70-80% of input material in the print process is produced using imported raw material. How will this affect your business, plus the pricing negotiations with your customers?
Fluctuations in exchange rates affect different stakeholders differently, in general. If the rupee appreciates, importers benefit while at the same time exporters will get adversity affected. When rupee depreciates its opposite. In the last few months, the rupee has continued to weaken against the USD and experts say that it will hit the Rs 70 mark. There's no doubt it will help the traditional export sector, but India is more of an importing country. Unfortunately, both crude and USD's simultaneous rise is adversely affecting import dependent printing sector. Even in advertising-related printing, 90% if its input requirements are dependent on imports.
Unfortunately, we don’t have domestic alternatives to turn to.
As you are aware, all large companies work with yearly contracts and it’s next to impossible to get any negotiations for upward price request. The year 2017-18 saw GST disruptions, and 2018-19 started off with downward slide of rupee against the USD. I just read that TN state industrial data shows that 49,329 SMEs closed their units and Sivakasi is second largest volume printing town in the world, after Gutenberg.
How will your company absorb this price increase? What is your strategy?
The rising crude prices will accept FMCG good like shampoos, deodorants, soaps, detergents. Manufacturers usually close their production cost much in advance as they need to print MRP on the final product before it reaches the retail counters. Since they do not have control on raw material cost, they would obviously re-negotiate with the last mile contractor, which are the print-packagers. Now as suppliers to the manufacturers, print-packagers have to face the heat on both sides. So you can imagine the plight of the advertising printed material supplier like us, who comes at the extreme end of the chain.
Will this raw material inflation temper your company’s outlook for the year? What is the percentage you are looking at?
We are at the end of first quarter of the financial year 2018-19. It’s too premature to say anything on our balance sheets right now. I would say, it’s going to be a difficult year and very challenging. The only option left for small units is: downsizing their operational expenses to float in anticipation of better days in days to come.
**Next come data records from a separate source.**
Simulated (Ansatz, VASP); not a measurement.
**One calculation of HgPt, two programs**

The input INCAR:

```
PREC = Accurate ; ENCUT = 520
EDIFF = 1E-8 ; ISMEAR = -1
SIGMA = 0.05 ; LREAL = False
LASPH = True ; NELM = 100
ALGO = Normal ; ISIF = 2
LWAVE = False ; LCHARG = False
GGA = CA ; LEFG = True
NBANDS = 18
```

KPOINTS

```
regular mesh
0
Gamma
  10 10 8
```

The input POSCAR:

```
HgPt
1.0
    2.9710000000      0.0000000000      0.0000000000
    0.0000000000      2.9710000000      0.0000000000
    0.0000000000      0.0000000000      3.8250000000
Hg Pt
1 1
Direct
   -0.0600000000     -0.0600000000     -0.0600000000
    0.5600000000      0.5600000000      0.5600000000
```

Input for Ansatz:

From an export point of view, a strong dollar will boost turnover. Your comments?
A weak rupee is naturally good for traditional sectors like textiles and software. The outlook is good for those who are printing for exported goods but its size is very small when compared to domestic consumption.
When the top-level delegation met the GoI representatives, they were asked what is the revenue the print and packaging industry contributes to the Exchequer? Can you hazard a guess?
I don’t have the latest numbers. The fact is India has the country with largest number of printing presses with approximately 30-lakh persons being directly employed and another 25-lakh in indirect employment with a growth of 18% year-on-year. We have 36 printing institutions where close to 4,000 printing engineers graduate every year. I think in 2017-18, Indian print-packaging’s turnover would be close to Rs
350-billion and by 2020 we are sure to cross the Rs 400-billion mark. There are close to 70,000 news papers. Currently the advertising industry contributes 0.5% of the GDP. FICCI report says, the total adverting spends across media in the year 2017 was Rs 5,6100-crore and our OOH contribution was close to Rs 3,500-crore.